At the end of January, world leaders from corporate, banking, and governmental institutions will gather in Davos, Switzerland for the 50th World Economic Forum. The business tycoons, global financers, and politicians will come together on the 21st-24th to discuss policy and business agendas to improve the state of the world from an economic viewpoint. Recently, however, the commercial and political magnates learned that the conference will also be hosting another guest—a far from conventional (but nevertheless influential) one having impact on the world of business.

The new guest is young Swedish climate activist Greta Thunberg, and she comes on behalf of the environment, urging leaders to abandon fossil fuels and prioritize the climate crisis from humanitarian and fiscal perspectives.

Thunberg announced her forthcoming attendance at Davos in an article for The Guardian on Friday, January 10th. In Thunberg’s signature biting rhetoric, her piece addresses the fact that fossil fuel companies are the leading cause of the climate catastrophe. She writes, “We call upon the world’s leaders to stop investing in the fossil fuel economy that is at the very heart of this planetary crisis. Instead, they should invest their money in existing sustainable technologies, research and in restoring nature. Short-term profit should not trump long-term stability of life.”

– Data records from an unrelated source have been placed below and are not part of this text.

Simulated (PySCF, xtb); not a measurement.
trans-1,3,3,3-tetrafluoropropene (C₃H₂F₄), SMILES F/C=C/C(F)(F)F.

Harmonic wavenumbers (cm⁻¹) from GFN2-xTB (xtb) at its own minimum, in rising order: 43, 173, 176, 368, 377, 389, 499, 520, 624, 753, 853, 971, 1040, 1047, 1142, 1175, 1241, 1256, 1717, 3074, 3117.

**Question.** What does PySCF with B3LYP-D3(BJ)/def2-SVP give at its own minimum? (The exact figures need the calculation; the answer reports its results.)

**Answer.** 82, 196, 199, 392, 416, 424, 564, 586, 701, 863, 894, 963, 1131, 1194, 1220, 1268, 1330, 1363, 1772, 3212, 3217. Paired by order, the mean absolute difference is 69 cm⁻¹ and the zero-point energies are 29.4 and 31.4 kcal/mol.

2020 Looks to be the Year that the Climate Reality comes Head to Head with Entrenched Interests

These stubborn, profit-driven corporations—many of which will be at the conference—are often the ones that lobby for policies that block environmental reformation towards renewable energy. This year’s conference theme, however, is “stakeholders for a cohesive and sustainable world”. Greta is attending to make sure that the conference lives up to its logline and that the participants do not shortchange the environment for financial benefit.

Greta has appeared at several global climate conferences and rallies over the past couple years. Ever since the seventeen-year-old girl dropped out of school in 2018 to become a climate activist, she has vehemently pressured leaders around the world to take action against global warming and prioritize the planet’s long-term wellbeing. At the end of 2019, she even held the stage at the UN Climate Conference in Madrid.

In Davos, however, she will be talking to a group of monetary-minded professionals. Due to the innate short-termism that often surrounds business self-interest, the discipline is at a crux with the climate crisis. Thus, the conference will provide a very difficult crowd for Thunberg to go up against and influence.

Nevertheless, as any environmentally aware person should know, the climate crisis is no longer a long-term issue. In the 2020s, it is already clear that we are facing contemporary and present cataclysms rather than some distant, hypothetical threat. Furthermore, regardless of temporal scales, when climate change reaches its worst, it will end up costing far more than any preemptive sustainable efforts might amount to if acted on immediately.

Turning the Corner from Recognition of a Crisis to the Search for Solutions

Many feel that 2019 was the year the it became impossible to deny that the climate is in crisis and that the cause is human activity releasing carbon gasses into the atmosphere. Starting in 2020, it now appears, the focus will be squarely on finding ways to stop the cause and, ultimately, to begin an extremely rapid and urgent transition to sustainable energy, which will, by definition, threaten the existing power structure based on fossil fuel business and wealth.

Although massive conflict related to this issue is certain, facing this impasse, from a political, economic and human perspective is as unavoidable as it in imperative. It can only be hoped that a large enough consensus can be built and that the focus can quickly shift away from the conflict and toward a joint effort to find solutions.

As we kick off the new year and decade, it is fitting that the world’s most famous, advocate for sustainable energy, as a way to combat the climate crisis, Time Magazine’s Person of the Year, should be on hand at Davos to demand, for all of us, that a conscious shift away from Fossil Fuels must begin immediately.